Highbank Lake
Highbank Lake
Mafic-Ultramafic Intrusions on the Highbank Lake Area
(click image to enlarge)
Northern Shield is exploring its Highbank Lake Property with Impala Platinum Holdings Limited. Impala, the world’s second largest producer of platinum, can earn a 60% interest in the PGE (including PGE by-products) potential of the property by funding $5 million of mineral exploration expenditures within five years. Northern Shield maintains a 100% interest in the chromite rights. The Highbank Lake Property is located in the James Bay Lowlands of north-western Ontario and covers an area of 400 km2 and represents one of the largest untested reef-hosted platinum and chromium prospects in North America.
Exploring Highbank Lake In early 2004, Northern Shield announced the discovery of a previously unknown layered intrusion at Highbank Lake in north-western Ontario, an area of scant outcrop. The layered intrusion extends for over 500 square kilometers, placing it amongst the top ten largest known layered intrusions in the world. Individual layers within the intrusion can be traced from airborne magnetic surveys for distances of 20-40 kilometres. Exploration at Highbank Lake is carried out following a model based on the Bushveld Layered Intrusive Complex in South Africa, which hosts approximately 80% of the world’s known reserves of PGEs in association with chromite-rich layers or “reefs”.

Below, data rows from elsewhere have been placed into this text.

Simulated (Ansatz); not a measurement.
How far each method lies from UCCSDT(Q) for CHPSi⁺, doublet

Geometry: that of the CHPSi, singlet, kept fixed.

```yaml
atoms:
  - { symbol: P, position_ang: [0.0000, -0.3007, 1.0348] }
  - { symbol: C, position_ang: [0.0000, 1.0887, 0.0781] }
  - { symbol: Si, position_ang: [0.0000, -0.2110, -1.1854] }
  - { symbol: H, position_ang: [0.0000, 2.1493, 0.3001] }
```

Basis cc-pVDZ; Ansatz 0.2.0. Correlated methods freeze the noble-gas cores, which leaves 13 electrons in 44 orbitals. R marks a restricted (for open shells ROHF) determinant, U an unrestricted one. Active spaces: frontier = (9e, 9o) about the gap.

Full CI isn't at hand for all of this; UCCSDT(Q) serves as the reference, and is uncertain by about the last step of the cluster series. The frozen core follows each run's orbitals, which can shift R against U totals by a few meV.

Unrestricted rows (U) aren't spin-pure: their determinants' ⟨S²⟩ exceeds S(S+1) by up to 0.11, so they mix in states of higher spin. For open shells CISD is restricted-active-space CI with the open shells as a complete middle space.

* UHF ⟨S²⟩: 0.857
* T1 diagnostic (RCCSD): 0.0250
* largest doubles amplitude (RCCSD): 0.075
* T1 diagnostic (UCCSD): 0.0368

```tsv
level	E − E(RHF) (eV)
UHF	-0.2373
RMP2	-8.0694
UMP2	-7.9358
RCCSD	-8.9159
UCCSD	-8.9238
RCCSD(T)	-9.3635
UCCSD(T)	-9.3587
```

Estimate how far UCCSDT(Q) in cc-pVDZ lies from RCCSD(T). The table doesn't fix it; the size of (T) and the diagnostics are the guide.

Northern Shield is exploring its Highbank Lake Property with Impala Platinum Holdings Ltd., the world’s second largest producer of platinum, who can earn a 60% interest in the PGE (including PGE by-products) potential of the property by funding $5 million of mineral exploration expenditures within five years from July 2005, the date of the option agreement with Impala. Northern Shield maintains a 100% interest in any chromite or other minerals, which are not extracted as a byproduct of PGE mining.
Highbank Lake Property
(click image to enlarge)
Chromite in Highbank Lake
During Northern Shield’s 2005 field season, four boulders of chromitite were recovered from overburden near the center of the property. The boulders, weighing between approximately 2 kg and 28 kg, all contain anomalous platinum, palladium and nickel values, and significant chromium. The discovery of the chromitite is very important as it, together with the abundance of chromite grains and chromitite fragments already recovered from previous stream sediment samples, provides further indication of the likelihood that chromitite layers or “reefs” are hosted within the layered intrusion. The presence of chromitite in the intrusion is critical as PGE mineralization is found within, or proximal to chromite-rich layers in all the major PGE deposits in the world (Merensky Reef and UG2 Reef -Bushveld, J-M Reef -Stillwater and MZS Great Dyke). Chromite is also the source of chromium used in the metallurgical, refractory and chemical industries. The Bushveld Complex in South Africa, contains numerous layers of chromitite, some of which are mined strictly for their chromium ore and one, the UG2, mined for its economic concentration of PGEs. Lithogeochemical analysis of these boulders were compared to analysis reported by Spider Resources Ltd. from chromitite intersected in core at their McFauld’s Lake Project. They revealed very distinct signatures, confirming that the boulders found at Highbank Lake have not been transported from the McFauld’s Lake area.There is currently no operating chromium mine in North America. The Cr2O3 (the naturally occurring compound in which chromium is found) grades of these chromitite samples are amongst the highest discovered in North America.
Chromite Chart
The first significant drill program to be conducted on the layered intrusion at Highbank Lake was completed in two phases in 2006. A 2000 meter drill program consisting of ten holes was conducted in June and July, with a follow-up 1250 meter program of four holes completed in October and November. Of the fourteen drill holes, twelve intersected the intrusion, one (06HB-02) was abandoned in overburden and another (06HB-08) did not intersect the intrusion. No significant PGE mineralization was identified in either program. However, significant, vanadium (V205) titanium
(TiO2)-iron(Fe) mineralization was encountered in a magnetite reef in hole 06HB-04. The grade and widths are comparable to similar mineralization found in the Bushveld Complex.
Despite disappointing results for PGEs, the geochemical trends identified by Northern Shield from the drill cores have been extremely useful in understanding the geometry and orientation of the intrusion. The geochemical pattern observed at Highbank Lake can be compared directly to that of the Bushveld and hence the stratigraphic position of the drill holes within a layered intrusion can be deduced. These comparisons by Northern Shield were supported by Dr. Wolfgang Maier, University of Western Australia, a world reknown expert in the Bushveld and other PGE-bearing mafic-ultramafic complexes.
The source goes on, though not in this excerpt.